We also offer some time-based options. You can subscribe to domains data for seven days, 1 month, 3 months, 6 months or 12 months. So for domains that you might just be curious about, it makes sense to buy them for seven days, just to check out the information. Those that you want to keep an eye on for longer, it makes sense to buy for 12 months, as the monthly price gets reduced as you subscribe for longer periods of time.
Eric Enge: What’s the cost for a domain that has 10,000 links to it?
Alex Chudnovsky: Let’s take your site for example. On your site, we have 78,000 external backlinks coming from 2,500 referring domains as of now. If you look at the price, you can get it for 10 credits for 7 days. Now, we sell credits and we have different packages for credits. If you buy a bigger package, you get a bigger discount. For example, if you are our client and you want to use our service a lot, it makes sense to buy a thousand credits, because you would get a 30% discount on that.
So, if you are a big buyer, the actual price of domains that you buy will be lower for you. In your case, it will be 10 credits for 7 days. In monetary terms, if you buy one thousand credits, it should cost about a dollar a credit. So that means that data on your site could be had for $10. That would include almost 79,000 external backlinks coming from 2,500 referring domains. So, you’ve got quite a popular website. We are also considering introducing a fixed fee subscription model in Q1 2009.
Eric Enge: That’s interesting. Yahoo reports 94,800 by the way. Of course, it has its own accuracy issues as we all know. When did you go live?
Alex Chudnovsky: Basically we do a lot of research at Majestic. We first launched our index in February of this year, but we only started selling payable information in July. The reason for that is that as we were building different indexes. We were providing a quantitative assessment to understand how close we were to Yahoo and Google.
To do this, we picked 20 URLs, some of which were from well-known websites such as Google, Wikipedia, CNN.com, etc. And, we took backlinks from last year that were reported by Google and Yahoo for these URLs.
Every time we made an index, we actually found the backlinks reported by Yahoo and Google in our index. So as we were growing our index, we could see whether we were improving our quality or not. And we found out that we were matching more and more. What it was showing was that our index is actually getting closer to that of Yahoo’s and less so to Google’s. And I think this is interesting because I don’t think our competition is doing something like this, at least not publicly.
Eric Enge: You are continuing to run your own crawlers?
Alex Chudnovsky: Absolutely, yes.
Eric Enge: Does your client base currently skew towards Europe or other geographies?

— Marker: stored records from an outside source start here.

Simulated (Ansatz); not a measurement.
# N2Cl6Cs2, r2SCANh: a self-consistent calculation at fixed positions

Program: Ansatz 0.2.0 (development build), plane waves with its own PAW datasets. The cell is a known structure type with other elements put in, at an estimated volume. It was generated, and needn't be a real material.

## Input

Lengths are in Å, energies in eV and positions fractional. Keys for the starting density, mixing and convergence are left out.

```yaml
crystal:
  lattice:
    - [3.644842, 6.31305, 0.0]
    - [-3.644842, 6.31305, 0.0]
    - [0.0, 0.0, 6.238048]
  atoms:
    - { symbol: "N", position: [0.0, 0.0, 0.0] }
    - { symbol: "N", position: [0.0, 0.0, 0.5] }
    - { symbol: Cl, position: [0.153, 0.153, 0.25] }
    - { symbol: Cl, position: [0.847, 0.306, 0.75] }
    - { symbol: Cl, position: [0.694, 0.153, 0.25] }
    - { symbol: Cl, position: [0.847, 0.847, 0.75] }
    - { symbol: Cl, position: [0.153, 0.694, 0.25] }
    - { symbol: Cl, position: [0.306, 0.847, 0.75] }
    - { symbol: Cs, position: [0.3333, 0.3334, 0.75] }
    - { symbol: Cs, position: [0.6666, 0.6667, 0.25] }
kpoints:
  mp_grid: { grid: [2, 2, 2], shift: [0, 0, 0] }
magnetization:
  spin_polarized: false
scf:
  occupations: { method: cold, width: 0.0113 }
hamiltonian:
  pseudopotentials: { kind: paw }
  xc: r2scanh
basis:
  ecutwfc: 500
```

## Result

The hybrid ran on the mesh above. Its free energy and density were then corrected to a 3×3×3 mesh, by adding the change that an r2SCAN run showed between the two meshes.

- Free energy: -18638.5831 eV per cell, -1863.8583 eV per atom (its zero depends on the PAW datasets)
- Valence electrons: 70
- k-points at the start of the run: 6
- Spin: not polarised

Alex Chudnovsky: I would say we get clients from the United States, Canada and a lot from Europe. I would say maybe it’s 60% from Europe and 40% from America.
If you look at the market size in real terms, it probably should be the other way around really. We are not as strong in the United States as we are in Europe, but we are gaining more and more customers and definitely growing in North America,
Note that in your interview of Rand Fishkin about Linkscape, you asked Rand a question about the bots that they are making use of, whether they are leveraged and if they do custom crawling for themselves. Rand said, in some cases but not all. At Majestic-12, we have our own crawler and we publish information about our own crawler and we are very open about these things.
We are not asking others to crawl for us. We actually crawl the data ourselves, we have the URLs and we decide what we crawl. It’s a hundred percent our effort.
Eric Enge: So you must have a fairly substantial data center in order to be able to do that level of crawling?
Alex Chudnovsky: Because we have a distributed computer network it allows us to offload this complicated task to a lot of computers. So, we do not actually need the data centers you would imagine required to sustain this sort of crawling. That’s our commercial advantage that gives us hope that we can reach Google scale in respect of web graph (backlinks) analysis.
Eric Enge: How do you acquire access to the computers that are within your network?
Alex Chudnovsky: This is done by people who join our project, the Majestic-12 Distributed Search Engine project. They join it and they will use our software on the computers that they own. We are not actually installing it ourselves. It’s one hundred percent volunteer and we have built quite a name in the distributed computing area. There are a number of projects out there, but we are fairly unique in that distributed computing projects would usually are CPU intensive.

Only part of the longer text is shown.